SA fuel retailers welcome SCA ruling suspending new licences, pending ministerial approval

Mineral Resources and Energy Minister Gwede Mantashe. Picture: Itumeleng English/Independent Newspapers

Mineral Resources and Energy Minister Gwede Mantashe. Picture: Itumeleng English/Independent Newspapers

Published Apr 23, 2024


The Fuel Retailers Association (FRA) has welcomed the Supreme Court of Appeal (SCA) judgment which ruled that all new fuel retail licences would be suspended until the minister of energy decided on the matter if existing licence holders were challenging their granting.

Responding to a Business Report media enquiry on Monday, FRA CEO Reggie Sibiya said appeals could take from six to 12 months, or years, as could be seen in this case where the appeal was lodged in 2021, and to date there was no outcome.

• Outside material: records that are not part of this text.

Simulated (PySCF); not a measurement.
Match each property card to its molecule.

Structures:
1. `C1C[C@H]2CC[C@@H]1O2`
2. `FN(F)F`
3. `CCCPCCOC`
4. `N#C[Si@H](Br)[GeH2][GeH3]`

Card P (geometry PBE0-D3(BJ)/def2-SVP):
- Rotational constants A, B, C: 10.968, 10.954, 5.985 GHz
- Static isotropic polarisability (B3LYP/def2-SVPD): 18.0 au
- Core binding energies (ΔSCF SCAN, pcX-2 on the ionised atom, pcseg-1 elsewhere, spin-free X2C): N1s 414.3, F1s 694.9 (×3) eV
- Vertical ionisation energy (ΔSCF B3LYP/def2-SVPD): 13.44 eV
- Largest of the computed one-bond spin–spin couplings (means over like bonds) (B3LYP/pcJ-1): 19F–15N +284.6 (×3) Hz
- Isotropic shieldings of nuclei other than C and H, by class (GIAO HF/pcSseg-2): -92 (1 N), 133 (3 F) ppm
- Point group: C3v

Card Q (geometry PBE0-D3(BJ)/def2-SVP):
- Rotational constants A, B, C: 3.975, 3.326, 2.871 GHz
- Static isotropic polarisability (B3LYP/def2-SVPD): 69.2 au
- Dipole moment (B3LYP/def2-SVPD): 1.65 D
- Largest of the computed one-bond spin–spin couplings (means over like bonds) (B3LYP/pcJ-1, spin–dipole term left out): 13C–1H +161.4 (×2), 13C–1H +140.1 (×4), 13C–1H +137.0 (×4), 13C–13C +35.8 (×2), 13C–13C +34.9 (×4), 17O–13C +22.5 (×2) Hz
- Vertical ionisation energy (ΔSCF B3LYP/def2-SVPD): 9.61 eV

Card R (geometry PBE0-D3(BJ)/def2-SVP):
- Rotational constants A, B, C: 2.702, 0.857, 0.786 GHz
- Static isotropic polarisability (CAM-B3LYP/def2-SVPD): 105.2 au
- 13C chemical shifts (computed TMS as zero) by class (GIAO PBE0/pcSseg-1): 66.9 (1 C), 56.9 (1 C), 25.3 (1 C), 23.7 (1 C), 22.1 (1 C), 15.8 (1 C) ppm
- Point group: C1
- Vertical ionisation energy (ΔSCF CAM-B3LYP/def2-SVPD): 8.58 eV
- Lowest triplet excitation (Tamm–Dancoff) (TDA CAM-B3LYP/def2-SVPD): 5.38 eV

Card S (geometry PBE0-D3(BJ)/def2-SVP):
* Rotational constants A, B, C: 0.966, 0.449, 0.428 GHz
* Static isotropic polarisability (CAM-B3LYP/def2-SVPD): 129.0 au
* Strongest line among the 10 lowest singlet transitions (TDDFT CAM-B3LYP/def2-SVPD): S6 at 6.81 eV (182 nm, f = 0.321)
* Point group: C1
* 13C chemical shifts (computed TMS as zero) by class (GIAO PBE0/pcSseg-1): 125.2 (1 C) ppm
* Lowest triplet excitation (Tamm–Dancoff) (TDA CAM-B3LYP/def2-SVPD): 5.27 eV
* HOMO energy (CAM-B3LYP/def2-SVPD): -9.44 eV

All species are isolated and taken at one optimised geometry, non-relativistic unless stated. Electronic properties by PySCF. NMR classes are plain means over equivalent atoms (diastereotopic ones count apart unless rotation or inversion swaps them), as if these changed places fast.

“This judgment will ensure that construction does not happen until the affected retailers have exhausted all their legal rights in opposing new to industry sites that will ultimately collapse their volumes and thus render them unviable,” Sibiya said.

“This judgment will promote the Petroleum Products Act (PPA) 2B objectives which the minister has been working against over the years, primarily section 2B(2)(a) which states the DMRE (Department of Mineral Resources and Energy) must promote an efficient retailing petroleum industry. It’s clear the mushrooming of service stations was counter-productive and was leading to a collapse in the industry.”

According to the SCA, the four appellants were holders of site and retail licences issued to them under the Petroleum Products Act 120 of 1977 (the Act) and operate three outlets in the central business district of Matatiele, where petroleum products were sold or offered for sale to customers.

These outlets were said to be near to each other.

“During May 2019 the third respondent made an application to the third respondent (the Controller) for a site licence and the fourth respondent applied for a retail licence (applications for site and retail licences) to enable them to operate an additional outlet in Matatiele,” it said.

The appellants lodged an objection against the granting of the site and retail licences to the respondents, contending that an additional retailer in Matatiele would ‘cannibalise’ the sales of the existing retailers and be contrary to the statutory requirements of efficacy and economic viability.

Despite the objection, the Controller was satisfied that the respondents’ applications met the requirements of the act and the Regulations regarding Petroleum Products Site and Retail Licences (the regulations) and informed the respondents that their applications were successful.

The Controller issued the site and retail licences to the respondents on March 8, 2021.

The FRA said it would ensure that the minister of mineral resources adhered to the legislated time frames of 90 days in adjudicating over appeals as per the SCA judgment in the Gensinger and Neave CC & Others v Minister of Department of Mineral Resources and Energy.

Sibiya said the industry should intensify the call for a review of the PPA and the promulgation of the draft retail and site licence guidelines as per the order of the High Court in 2014 which had not happened to date.

He said they hoped this court judgment would give a sense of urgency in the department in taking decisions on these critical issues that could destroy the industry.

Sibiya said this judgment ensured that all affected parties were not prejudiced and as such it was much welcomed.

The DMRE was not immediately available for comment on its next course of action on the matter.